Shares of Sally Beauty Holdings Inc. (NYSE:SBH) fell on Thursday following the company's fiscal second-quarter report. Results were mixed relative to analyst expectations, with a decline in same-store sales overshadowing earnings. The stock was down 10.7% at market close.
Sally Beauty reported second-quarter revenue of $975.3 million, up 0.9% year over year and in line with analyst expectations. The top line benefited from foreign currency translation to the tune of 170 basis points, meaning that constant-currency revenue declined year over year. Same-store sales slumped 1.4% during the quarter.
Non-GAAP earnings per share came in at $0.54, up from $0.44 in the prior-year period but $0.02 short of analyst expectations. The non-GAAP numbers exclude restructuring charges as well as costs related to debt financing activities.
While Sally Beauty's per-share earnings rose during the quarter, the main drivers were lower income tax expense due to U.S. tax reform, reduced share count from share buybacks, and lower interest from debt refinancing. Both gross and operating margins declined year over year, by 60 basis points and 90 basis points, respectively.
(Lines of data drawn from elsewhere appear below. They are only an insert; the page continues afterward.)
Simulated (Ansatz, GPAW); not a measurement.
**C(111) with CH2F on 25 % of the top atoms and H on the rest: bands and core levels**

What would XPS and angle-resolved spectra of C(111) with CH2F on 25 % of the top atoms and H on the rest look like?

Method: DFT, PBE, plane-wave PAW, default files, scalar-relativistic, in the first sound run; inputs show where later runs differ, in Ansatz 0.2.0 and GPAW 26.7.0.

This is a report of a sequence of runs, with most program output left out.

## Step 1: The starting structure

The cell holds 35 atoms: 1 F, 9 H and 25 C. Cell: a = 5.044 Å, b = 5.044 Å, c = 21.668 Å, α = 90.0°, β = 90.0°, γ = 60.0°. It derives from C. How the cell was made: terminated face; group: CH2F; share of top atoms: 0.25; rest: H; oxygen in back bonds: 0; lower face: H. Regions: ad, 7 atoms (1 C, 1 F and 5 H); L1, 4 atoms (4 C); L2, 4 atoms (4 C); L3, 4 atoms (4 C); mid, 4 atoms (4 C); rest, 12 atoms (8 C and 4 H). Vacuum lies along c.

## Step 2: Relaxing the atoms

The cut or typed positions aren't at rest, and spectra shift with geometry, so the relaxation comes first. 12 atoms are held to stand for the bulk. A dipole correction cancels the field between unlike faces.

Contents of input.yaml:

"Although we delivered sequential improvement in same store sales and sustained growth in our Sally e-commerce business, traffic trends in our Sally Beauty stores in the U.S. continued to be a challenge," said Sally Beauty CEO Chris Brickman.
Sally Beauty now expects same-store sales to decline by 1% in fiscal 2018. Adjusted operating income is expected to decline slightly, but the company expects double-digit growth in adjusted earnings per share thanks to a lower tax rate, reduced interest costs, and a lower share count.
Along with its second-quarter results, Sally Beauty announced an expansion of its 2018 restructuring plan. The company expects to realize between $14 million and $15 million of additional annualized cost savings, with the majority being invested in key strategic initiatives.
While Sally Beauty managed to grow earnings during the quarter, it was mostly due to a one-time boost from tax reform. With same-store sales slumping, investors ignored the earnings growth and pushed down the stock.